Issue #7274 has been updated by rits (First Last).


matz (Yukihiro Matsumoto) wrote:
> @rits You haven't read my message above, have you?
> 
> >It is due to implementation limitation of CRuby.
> >
> >The structure of instances of subclass (TT_XXX) may be different from superclasses.
> >In that case, the C implemented methods would crash.
> >
> >So we prohibit them conservatively.
> 
> Matz.

Neither I nor marcandre understood what you were alluding to and asked for a clarification, but you just repeated without clarifying.

You appear to be saying, and please correct if that's wrong, that a method from a subclass can not safely be bound to an instance of a superclass.  If so, please note, that is not what's being suggested. sub_foo, from the original example, is a method that is defined in the superclass, not the subclass.

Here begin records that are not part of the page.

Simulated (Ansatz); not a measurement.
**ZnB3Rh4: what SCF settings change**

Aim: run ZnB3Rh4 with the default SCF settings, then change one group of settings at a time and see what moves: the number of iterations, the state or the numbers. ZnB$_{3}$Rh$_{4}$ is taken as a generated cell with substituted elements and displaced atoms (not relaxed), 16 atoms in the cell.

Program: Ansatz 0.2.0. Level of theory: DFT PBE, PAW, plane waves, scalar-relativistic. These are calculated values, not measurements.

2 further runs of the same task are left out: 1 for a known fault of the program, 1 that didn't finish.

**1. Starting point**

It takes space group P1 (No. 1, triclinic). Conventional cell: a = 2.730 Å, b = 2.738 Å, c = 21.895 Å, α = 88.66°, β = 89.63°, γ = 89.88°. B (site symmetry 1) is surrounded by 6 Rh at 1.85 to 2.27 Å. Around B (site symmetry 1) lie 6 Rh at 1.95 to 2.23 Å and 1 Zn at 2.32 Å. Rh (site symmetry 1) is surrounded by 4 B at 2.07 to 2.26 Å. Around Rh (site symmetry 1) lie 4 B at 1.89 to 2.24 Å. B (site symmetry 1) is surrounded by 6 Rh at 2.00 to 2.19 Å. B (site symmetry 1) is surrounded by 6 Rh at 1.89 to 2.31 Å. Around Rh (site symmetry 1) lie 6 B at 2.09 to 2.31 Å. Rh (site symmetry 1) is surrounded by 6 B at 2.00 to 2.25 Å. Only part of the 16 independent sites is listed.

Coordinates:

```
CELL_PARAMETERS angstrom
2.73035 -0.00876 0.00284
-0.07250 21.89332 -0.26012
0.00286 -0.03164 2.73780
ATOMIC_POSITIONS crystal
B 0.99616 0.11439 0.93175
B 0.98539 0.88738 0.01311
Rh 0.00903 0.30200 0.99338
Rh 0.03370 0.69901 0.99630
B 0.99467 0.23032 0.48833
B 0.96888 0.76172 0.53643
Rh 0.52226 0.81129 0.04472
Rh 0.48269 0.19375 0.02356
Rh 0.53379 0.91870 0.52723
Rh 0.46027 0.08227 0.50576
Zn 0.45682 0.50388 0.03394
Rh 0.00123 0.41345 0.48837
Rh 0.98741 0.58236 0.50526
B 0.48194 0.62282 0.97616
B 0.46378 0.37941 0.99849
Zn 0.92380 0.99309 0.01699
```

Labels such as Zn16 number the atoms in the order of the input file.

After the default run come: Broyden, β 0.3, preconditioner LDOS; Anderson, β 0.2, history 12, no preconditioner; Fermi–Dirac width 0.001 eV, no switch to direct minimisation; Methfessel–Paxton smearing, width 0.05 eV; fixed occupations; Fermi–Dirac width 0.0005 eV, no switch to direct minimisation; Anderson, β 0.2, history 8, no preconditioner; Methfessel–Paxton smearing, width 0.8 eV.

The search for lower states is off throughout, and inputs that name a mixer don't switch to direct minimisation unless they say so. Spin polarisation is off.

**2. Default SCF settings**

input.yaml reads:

----------------------------------------
Feature #7274: UnboundMethods should be bindable  to any object that is_a?(owner of the UnboundMethod)
https://bugs.ruby-lang.org/issues/7274#change-43153

Author: rits (First Last)
Status: Rejected
Priority: Normal
Assignee: matz (Yukihiro Matsumoto)
Category: core
Target version: next minor


=begin
as a corollary, (({UnboundMethod}))s referencing the same method name on the same owner, should be equal

currently (({UnboundMethod}))s binding is determined by the class via which they were retrieved, not the owner

 class Base; def foo; end end
 class Sub < Base; end

 base_foo = Base.instance_method :foo
 sub_foo = Sub.instance_method :foo
 sub_foo.bind(Base.new).call

(({sub_foo.owner})) is (({Base})) so there does not seem to be any reason why it's not safe for it to bind to an instance of (({Base})).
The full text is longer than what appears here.